[Zope] CorruptTransactionError (Bad news for production site!)

Richard Taylor r.taylor@eris.dera.gov.uk
06 Jul 2000 14:48:41 +0100


Jim

Thank you for your prompt response. This is what I love about using
Open Source Software, the responses come from peole who really know
what they are talking about.

Further responses in-line.



Jim Fulton <jim@digicool.com> writes:

> Richard Taylor wrote:
> > 
> > Today I had to role back two days of transactions from my production
> > site because when I packed the database I was informed of a
> > CorruptTransactionError.
> 
> Did anything else happen previous to this? Did you run out of space
> or anything like that?
>

We had been doing some extensive development work and the ZDB had
reached about 2Gbytes, but the disk was not full. I packed the
database (down to 10M approx.) without any trouble. We then carried
on using the system for another two days and I then packed the
database again. This time I got the CorruptTransactionError. I
followed the instruction to truncate the database and successfully
recovered it. Close examination of the bobo_modification_times on the
objects left in the database showed that the error occurred at about
the time of the first pack.
 
> You should have been able to use Data.fs.old, which is a copy
> of the database before the pack to restore the data. Or was the
> error in there too?  I'd be interested in looking at the Data.fs
> file before the pack to try to figure out what might have gone wrong.
> 
Unfortunately the error occurred after (or during the first pack) the
second pack over-rote the Data.fs.old with the corrupt database. The
real problem was that the corrupt transaction did not have an
immediate affect.

> (If you send my your Data.fs file, please remember to send it
> to me privately and to zip or compress it. :)
>
I would love to send you the Data.fs file but unfortunately it
contents sensitive commercial information for my company and I would
be sacked for sending it out. 

I know how difficult it is to track down bugs when people will not
give you repeatable examples, but I just can't send this stuff out.
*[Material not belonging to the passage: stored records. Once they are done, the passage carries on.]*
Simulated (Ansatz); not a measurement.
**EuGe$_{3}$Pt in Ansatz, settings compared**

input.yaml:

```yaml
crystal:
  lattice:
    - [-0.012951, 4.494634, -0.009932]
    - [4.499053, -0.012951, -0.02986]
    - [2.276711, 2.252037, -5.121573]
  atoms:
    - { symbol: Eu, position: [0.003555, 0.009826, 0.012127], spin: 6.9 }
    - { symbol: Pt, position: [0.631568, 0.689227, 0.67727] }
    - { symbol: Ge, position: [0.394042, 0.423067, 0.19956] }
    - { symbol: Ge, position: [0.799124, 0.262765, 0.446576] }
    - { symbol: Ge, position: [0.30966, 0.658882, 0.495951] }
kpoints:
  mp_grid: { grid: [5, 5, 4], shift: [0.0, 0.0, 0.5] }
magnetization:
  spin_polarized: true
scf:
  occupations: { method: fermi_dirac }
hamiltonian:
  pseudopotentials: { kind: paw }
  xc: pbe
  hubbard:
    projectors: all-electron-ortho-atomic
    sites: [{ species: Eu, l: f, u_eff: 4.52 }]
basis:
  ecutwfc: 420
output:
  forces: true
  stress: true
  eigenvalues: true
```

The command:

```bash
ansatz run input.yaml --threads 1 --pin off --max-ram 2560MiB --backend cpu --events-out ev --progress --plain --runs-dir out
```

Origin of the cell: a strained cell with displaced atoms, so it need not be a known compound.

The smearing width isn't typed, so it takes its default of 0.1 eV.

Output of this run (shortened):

> > We are using Zope for an internal knowledge management application
> > where anyone in the organization can add objects. So I have no way of
> > know what was added after the fateful transaction and no way of
> > getting any of it back.
> > 
> > Bummer!
> 
> Indeed.
> 
> > I think this raises a few questions about ZDB:
> > 
> > 1) We need some tools for selectively removing bad transactions
> >    rather than just truncating Data.fs back to the last good one and
> >    loosing everything that comes after it.
> 
> Zope 2.2 has just such a tool. In the ZODB directory, there is a 
> Python script, fsrecover.py which simply calls the recover function
> in the FileStorage module. This will work with any 2.x databases.
> It scans from both the beginning and the end of the file until 
> it finds a corrupted section and then removes the corrupted portion
> from the file.  You utility modifies the file in-place, so you need
> to shut-down the site, or work on a copy when you use it.
>

Fantastic! this is exactly what I was banging on about. No if only I
had not deleted the original corrupt Data.fs file out of discussed I
would be able to get back my stuff (I think I need a serious talking
to.)
 
> > 2) We could do with a tools that can verify the ZODB offline. This
> >    could then be run at regular intervals (maybe once an hour from
> >    cron) so that corruptions can be picked up earlier.
> 
> You could use a little Python script that did something like:
> 
>   import ZODB.FileStorage
>   file_name='../../var/Data.fs'
>   file=open(file_name, 'r+b')
>   index={}
>   vindex={}
>   tindex=[]
>   ZODB.FileStorage.read_index(
>         file, file_name, index, vindex, tindex)
> 
> This basically reads the FileStorage index as would normally
> be done during startup.
>

I shall be installing (and testing) this tonight!

> > 3) Some way to find out what was added after a corrupt transaction is
> >    needed so that at least I could see who I need to ask to re-add
> >    their stuff.
> 
> The fsrecover script should avoid the need for this.
>

Agreed.
 
> Jim
> 

Richard